So, I’ve been silent for a week, mostly because I have been busy seeing sights and sleeping off cheap alcohol, but also because I’ve found it hard to write about Istanbul. This isn’t because I didn’t like it – I loved it (mostly), but because it was very beautiful and I’m not sure my writing skills when talking about beautiful things will extend to much beyond ‘Ooh, look at this pretty thing! Now look at this pretty thing too!’. I will give it a go anyway, lest people start thinking I’ve died (or something slightly less dramatic like smashing my computer).
We had 2 free days in Istanbul, which is nowhere near enough time and I exhausted myself trying to tick off as many sights as possible (foolish Hannah), so I’d very much like to come back sometime and do it more slowly – and possibly at a less soul-meltingly hot time of year.
I also have about 200 pictures of tiles, mosaics and frescoes – I may have gone a tiny bit overboard. Don’t worry, I will not attempt to post them all, I have had my fill of them for a good week at least.
So we started off Istanbul with the Ayasofya (Hagia Sofia, or as I just tried to type Haggis Sofia which would probably not be as picturesque), which was originally built as a Christian church*, then converted to a mosque, and is now a museum. Amazingly, and I do not know why, probably because we did not pay for the audio tour, when it was converted the Muslims didn’t remove any of the Christian artwork so you get both cultures sitting right next to each other on the same wall.
This is not the best picture in the world, but I thought it was interesting – the curved wall was built in the original Christian church, but then the golden niche (called a mihrab) was added to the mosque, so the reason it isn’t central is because it has to face Mecca.
After the Ayasofya we visitied the Basilica Cistern – very dark, very atmospheric, very tricky to someone who has not yet mastered the manual settings on her rubbish camera.

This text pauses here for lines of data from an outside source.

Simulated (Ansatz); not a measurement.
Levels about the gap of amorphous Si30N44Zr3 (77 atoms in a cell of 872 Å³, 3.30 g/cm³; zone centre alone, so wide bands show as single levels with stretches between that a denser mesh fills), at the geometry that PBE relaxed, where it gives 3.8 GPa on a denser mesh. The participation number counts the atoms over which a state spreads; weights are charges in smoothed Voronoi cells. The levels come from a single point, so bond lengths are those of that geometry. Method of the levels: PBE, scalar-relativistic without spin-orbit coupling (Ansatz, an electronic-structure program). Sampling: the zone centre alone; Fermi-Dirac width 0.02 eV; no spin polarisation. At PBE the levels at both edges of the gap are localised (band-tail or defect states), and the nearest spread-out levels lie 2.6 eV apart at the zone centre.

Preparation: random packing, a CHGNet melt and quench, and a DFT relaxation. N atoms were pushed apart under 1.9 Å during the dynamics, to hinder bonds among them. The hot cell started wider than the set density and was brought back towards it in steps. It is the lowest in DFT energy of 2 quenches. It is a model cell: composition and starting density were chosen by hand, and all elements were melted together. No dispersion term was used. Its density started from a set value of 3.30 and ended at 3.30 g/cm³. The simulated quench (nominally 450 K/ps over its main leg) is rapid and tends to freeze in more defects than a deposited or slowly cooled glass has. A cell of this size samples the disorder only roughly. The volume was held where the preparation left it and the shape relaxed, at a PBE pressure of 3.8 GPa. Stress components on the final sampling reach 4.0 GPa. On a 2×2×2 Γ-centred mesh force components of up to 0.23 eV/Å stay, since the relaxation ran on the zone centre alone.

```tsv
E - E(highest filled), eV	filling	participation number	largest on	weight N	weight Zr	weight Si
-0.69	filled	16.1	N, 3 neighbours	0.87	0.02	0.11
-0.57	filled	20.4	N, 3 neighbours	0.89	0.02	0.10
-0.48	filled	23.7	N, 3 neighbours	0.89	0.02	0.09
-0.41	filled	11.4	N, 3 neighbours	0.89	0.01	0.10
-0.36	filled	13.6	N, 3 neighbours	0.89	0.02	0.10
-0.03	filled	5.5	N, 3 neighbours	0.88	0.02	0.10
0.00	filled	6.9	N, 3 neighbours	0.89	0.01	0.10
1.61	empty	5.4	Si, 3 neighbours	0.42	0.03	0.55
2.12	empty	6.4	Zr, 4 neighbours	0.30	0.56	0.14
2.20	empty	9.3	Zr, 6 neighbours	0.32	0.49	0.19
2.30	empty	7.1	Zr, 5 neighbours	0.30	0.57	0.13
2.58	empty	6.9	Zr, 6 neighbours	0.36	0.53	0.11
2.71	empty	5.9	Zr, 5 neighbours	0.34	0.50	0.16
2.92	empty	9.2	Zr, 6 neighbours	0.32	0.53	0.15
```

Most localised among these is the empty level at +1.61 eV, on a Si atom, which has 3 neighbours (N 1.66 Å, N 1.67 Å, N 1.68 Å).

Hmm. Not spectacular. Must work on that.
After the Basilica we wrapped our heads in sarongs for a quick visit to the Blue Mosque, which to be honest is more red than blue inside
Top tip for day one: Street food is fun, but if you buy something sticky on a hot and slightly breezy day, be aware that it will inevitably end up in your hair. This is called macun, and I’m not sure what it is but it kind of tastes like melted gummy bears – probably not for everyone, but then I’m developing a reputation for a sweet tooth on this trip!
On the second day we went to Topkapi Palace which was…pretty. Ooh, look at this pretty thing:
Rounded the day off with whirling dervishes and nargile pipes (I partook briefly,and someone has a photo of me coughing my guts up because I was never in the cool crowd at school so I never smoked a cigarette. Oh there goes all my carefully crafted awesomeness), before spending 6 hours of the next morning/afternoon sweltering at the Iranian embassy – plenty more of that fun to come on this trip!
More of Turkey to come :)
*No, I do not have dates, I’m writing this without wifi and frankly whenever I see dates on any explanatory signs my brain starts making exaggerated snoring noises and steering me towards the pretty pretty walls instead.